Religious Liberty and the Bullies

on October 21, 2014

Editor’s note: This article was originally published on ReligionToday.com. It is cross-posted with permission.

As I wrote The Liberty Threat: The Assault on Religious Freedom in America Today, people asked, tongue in cheek, if I was finding any violations of religious liberty. I was, of course, finding plenty, but this new one even shocks me: the city of Houston, Texas demanding pastors turn over transcripts of sermons and other communications that may have dealt with sexuality or gender.

Now in fairness, after Mayor Annise Parker called the sermons “fair game,” she has backed down—at least a bit, but regardless of recent changes, the story is chilling because of what she thought she could get away with.

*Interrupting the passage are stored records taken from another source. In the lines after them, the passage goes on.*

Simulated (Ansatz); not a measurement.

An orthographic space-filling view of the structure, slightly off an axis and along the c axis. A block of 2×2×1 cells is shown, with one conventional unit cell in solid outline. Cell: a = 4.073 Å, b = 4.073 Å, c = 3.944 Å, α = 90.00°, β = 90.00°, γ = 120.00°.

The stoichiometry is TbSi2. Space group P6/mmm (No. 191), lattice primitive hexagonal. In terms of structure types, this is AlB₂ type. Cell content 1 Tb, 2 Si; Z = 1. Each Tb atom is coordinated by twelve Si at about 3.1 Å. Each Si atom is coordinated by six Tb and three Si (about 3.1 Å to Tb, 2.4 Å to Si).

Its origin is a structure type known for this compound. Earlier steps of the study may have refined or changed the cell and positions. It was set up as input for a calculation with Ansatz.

In May, the city adopted the Houston Equal Rights Ordinance (HERO) that not only designated homosexual and transgendered people as protected classes, but also allows “gender confused” people to use any public restroom, locker room, or shower facility they wish regardless of the designation of “Men” or “Women” or “Boys” or “Girls” on the door.

That thrilled some in Houston including Mayor Parker who is openly lesbian and commented that the ordinance was “all about me.” Others including many pastors were shocked in part by the open door (pun intended) allowing sexual predators to exploit their newfound freedom to watch, stalk, and/or assault women and children.

So a petition drive ensued demanding the measure be put to public vote. While the City Secretary confirmed sufficient signatures to put the question on the ballot, the City Attorney stepped in and stopped it. That led to a lawsuit and the sermon subpoenas even though some of the pastors who received subpoenas have nothing to do with the suit. Nonetheless, those who refuse to comply risk being cited for contempt.

Alliance Defending Freedom (ADF) stepped in to protect the pastors and their pressure worked. As ADF Litigation Counsel Christiana Holcomb said, “The city council and its attorneys are engaging in an inquisition designed to stifle any critique of its actions. Political and social commentary is not a crime; it is protected by the First Amendment.” Their lawsuit to stop the subpoenas states that the city’s demands are “overbroad, unduly burdensome, harassing, and vexatious.”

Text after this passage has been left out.